Watching “An Evening with Chinua Achebe” via @LibraryCongress

7th graders in Albert DeGrasse’s classes are about to begin reading Chinua Achebe’s Things Fall Apart.

Today they read Chinua’s recent NY Times obituary from March, 2013. Albert asked them to consider this quote from the article:

“I grew up among very eloquent elders,” he said in an interview with The Associated Press in 2008. “In the village, or even in the church, which my father made sure we attended, there were eloquent speakers.” That eloquence was not reflected in Western books about Africa, he said, but he understood the challenge in trying to rectify the portrayal.
“You know that it’s going to be a battle to turn it around, to say to people, ‘That’s not the way my people respond in this situation, by unintelligible grunts, and so on; they would speak,’ ” Mr. Achebe said. “And it is that speech that I knew I wanted to be written down.”

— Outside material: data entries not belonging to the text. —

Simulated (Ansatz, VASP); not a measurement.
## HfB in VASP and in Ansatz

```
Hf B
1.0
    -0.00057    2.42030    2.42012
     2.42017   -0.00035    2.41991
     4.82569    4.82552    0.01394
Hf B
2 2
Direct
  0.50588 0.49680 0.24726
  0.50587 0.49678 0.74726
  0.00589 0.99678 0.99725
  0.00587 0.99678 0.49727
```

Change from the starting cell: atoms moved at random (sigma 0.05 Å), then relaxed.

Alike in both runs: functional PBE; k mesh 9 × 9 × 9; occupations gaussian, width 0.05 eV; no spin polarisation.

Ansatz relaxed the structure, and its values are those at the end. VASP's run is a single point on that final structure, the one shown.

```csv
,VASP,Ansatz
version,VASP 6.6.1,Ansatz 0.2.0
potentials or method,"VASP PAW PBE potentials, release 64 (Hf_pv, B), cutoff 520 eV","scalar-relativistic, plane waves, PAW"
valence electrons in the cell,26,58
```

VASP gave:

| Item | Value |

They also watched 24 minutes (from 13:00 – 37:00) of An Evening with Chinua Achebe which commemorated his birthday and the book’s 50th anniversary in 2008. The video is available on the Library of Congress YouTube channel and embedded below. Considering the quote above, it is particularly interesting that in the video, Chinua specifically chose to read a passage where the protagonist, Okonkwo, is offered advice from an eloquent elder, Okonkwo’s maternal uncle. Before reading the passage aloud, Chinua says that the words have a very different meaning for him now than it did 50 years previously, probably as he is now an elder. Meta, indeed.